Step 1: Introduction
Commercial jigs start at about $1600. For the beginner this could be a huge investment - the equivalent of many bicycles worth of tubing.
There is also the option of building a jig out of 8020, such as described in my Instructable here. However, the cost on this is also not trivial, probably $350-$500, and it does require some machining work that is outside of the common garage tools.
If you ask around on the internet, many people will tell you that you don't really even need a jig, you just need a flat surface and some sort of tooling to hold your tubes at a fixed height above the surface. This is quite true, but for some people using an old pool table or maybe a surface plate is not exactly convenient, due to the size and weight.
This design and method is what I developed over building my first 5 frames. It's compact and cheap, and works by giving you a system of 3 small orthogonal flat surfaces to work with, and several means of holding tubes at the right position while you tack them.
However, since this jig is compact, you can only work on one joint at a time. This is the standard way for beginners to build, as described in the Paterek Manual. If you haven't heard of it yet, it's essentially the beginning framebuilder's bible. You can purchase it from Paterek or Henry James. The main disadvantage on this is that you never see the complete picture of the frame until you tack in the last tube. You can't set it up and then have a sanity check where you can see if it all makes sense.
I no longer have this jig, having moved on to my 8020 design, so I had to reproduce everything in SketchUp. For the sake of speed, I didn't model everything exactly to scale or try to make everything look perfect. But it should get the idea across.
If this Instructable helps you out, you can always show your appreciation through my Amazon Wish List.
Speaking of books, you might also want to check out Atomic Zombie's Bicycle Builder's Bonanza. While it doesn't cover classical framebuilding like the Paterek Manual, it does have lots of good ideas for "low road" building.

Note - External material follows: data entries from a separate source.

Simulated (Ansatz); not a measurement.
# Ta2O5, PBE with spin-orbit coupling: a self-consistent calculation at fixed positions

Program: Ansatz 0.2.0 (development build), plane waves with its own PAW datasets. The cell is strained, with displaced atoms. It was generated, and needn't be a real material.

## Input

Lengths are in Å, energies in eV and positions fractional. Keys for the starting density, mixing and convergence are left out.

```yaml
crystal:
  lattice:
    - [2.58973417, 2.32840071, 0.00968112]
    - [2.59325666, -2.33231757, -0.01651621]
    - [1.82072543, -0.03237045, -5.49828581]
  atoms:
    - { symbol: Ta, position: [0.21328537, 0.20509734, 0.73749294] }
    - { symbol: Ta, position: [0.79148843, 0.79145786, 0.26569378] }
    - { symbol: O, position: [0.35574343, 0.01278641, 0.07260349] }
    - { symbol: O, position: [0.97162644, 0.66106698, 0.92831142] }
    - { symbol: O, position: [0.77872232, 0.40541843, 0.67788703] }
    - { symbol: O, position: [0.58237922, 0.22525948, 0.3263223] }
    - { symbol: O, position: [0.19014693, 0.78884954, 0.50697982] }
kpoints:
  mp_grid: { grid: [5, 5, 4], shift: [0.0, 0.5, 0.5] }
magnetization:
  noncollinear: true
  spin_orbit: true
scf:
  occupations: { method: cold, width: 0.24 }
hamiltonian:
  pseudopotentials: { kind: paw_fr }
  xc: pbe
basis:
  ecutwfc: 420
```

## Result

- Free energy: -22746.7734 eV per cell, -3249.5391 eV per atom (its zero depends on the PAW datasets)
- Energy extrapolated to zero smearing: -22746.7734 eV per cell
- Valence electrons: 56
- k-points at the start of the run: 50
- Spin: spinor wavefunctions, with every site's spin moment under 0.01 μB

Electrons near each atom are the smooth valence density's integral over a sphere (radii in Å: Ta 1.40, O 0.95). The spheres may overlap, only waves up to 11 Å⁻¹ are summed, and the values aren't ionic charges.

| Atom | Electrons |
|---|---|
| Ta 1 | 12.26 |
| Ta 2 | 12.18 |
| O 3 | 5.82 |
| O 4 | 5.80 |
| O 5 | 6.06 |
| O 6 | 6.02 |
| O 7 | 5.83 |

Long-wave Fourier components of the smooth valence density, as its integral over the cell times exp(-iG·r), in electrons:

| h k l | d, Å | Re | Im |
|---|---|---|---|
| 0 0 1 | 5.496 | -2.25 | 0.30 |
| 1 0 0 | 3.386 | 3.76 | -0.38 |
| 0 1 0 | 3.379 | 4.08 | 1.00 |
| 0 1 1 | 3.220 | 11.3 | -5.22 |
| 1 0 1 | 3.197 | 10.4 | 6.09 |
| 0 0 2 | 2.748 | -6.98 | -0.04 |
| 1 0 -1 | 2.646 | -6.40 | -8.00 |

The materials are simple steel structural shapes:
1" x 1/4" bar, about 6", though get a foot since you'll eventually use it.
4"x 3" angle iron, give or take an inch in either leg, about 7-8' total
1"x 1" angle iron, another foot or so
Old rear hub axle(s) or similarly sized threaded rod and nuts
Some bolts, about M5 x 40 or whatever you have taps for.
A couple of Welder's magnets, available from Harbor Freight for cheap.
For tools you'll need a hacksaw, a drill and bits, and a tap to match your bolts.